Pottermania continues to follow J K Rowling wherever she goes, even when there's no sign of Harry Potter. Rowling, above, hasn't yet launched her first novel for adults, The Casual Vacancy, and it is already turning into a circus.
Tickets for her reading and Q&A this Thursday at London's 900-seat Queen Elizabeth Hall sold out within 48 hours. The book signing is limited to one copy per audience member. If you're desperate for a ticket, three were knocking around on eBay for £65-a-piece a few days ago (their original price is £12 to £15), while a signed copy of the book (which, for the uninitated few, has nothing to do with Hogwarts) was going for £475.

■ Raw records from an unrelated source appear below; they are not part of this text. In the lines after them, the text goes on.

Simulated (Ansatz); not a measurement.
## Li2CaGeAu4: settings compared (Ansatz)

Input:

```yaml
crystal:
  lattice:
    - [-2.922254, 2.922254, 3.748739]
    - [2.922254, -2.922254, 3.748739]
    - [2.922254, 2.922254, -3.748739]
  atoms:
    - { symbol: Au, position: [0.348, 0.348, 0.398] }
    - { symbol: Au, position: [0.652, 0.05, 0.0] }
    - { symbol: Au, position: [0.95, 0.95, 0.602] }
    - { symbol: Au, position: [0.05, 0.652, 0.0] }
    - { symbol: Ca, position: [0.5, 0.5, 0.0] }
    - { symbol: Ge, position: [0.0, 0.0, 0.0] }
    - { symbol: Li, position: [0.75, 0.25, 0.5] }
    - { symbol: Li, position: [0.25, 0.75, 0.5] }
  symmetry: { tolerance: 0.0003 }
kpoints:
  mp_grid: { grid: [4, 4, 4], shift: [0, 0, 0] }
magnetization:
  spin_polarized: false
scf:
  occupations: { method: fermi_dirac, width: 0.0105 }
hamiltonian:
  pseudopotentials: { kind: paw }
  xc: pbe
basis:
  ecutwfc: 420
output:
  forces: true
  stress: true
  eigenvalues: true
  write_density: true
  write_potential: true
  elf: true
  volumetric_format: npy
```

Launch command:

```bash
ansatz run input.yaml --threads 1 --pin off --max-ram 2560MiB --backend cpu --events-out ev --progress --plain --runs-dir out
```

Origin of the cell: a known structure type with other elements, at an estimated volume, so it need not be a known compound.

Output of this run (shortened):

Astonishingly, the book hasn't even been signed yet but the seller clearly indicates he/she will turn up to the Cheltenham Literary Festival at the beginning of October to get a dedication before it is put it the post to the lucky buyer. The book is apparently a "big novel about a small and seemingly idyllic English town with an uncertain future".
Lauper releases a memoir, and as for Beth … ditto
If you like renegade pop divas, two of the best are putting out memoirs: Beth Ditto and Cyndi Lauper, right. They will no doubt be as unpretentious as we expect them to be. Ditto, who has called hers Coal Into Diamonds, notes: "This is my story – growing up feeling like you are on the margins of society and struggling to find your place.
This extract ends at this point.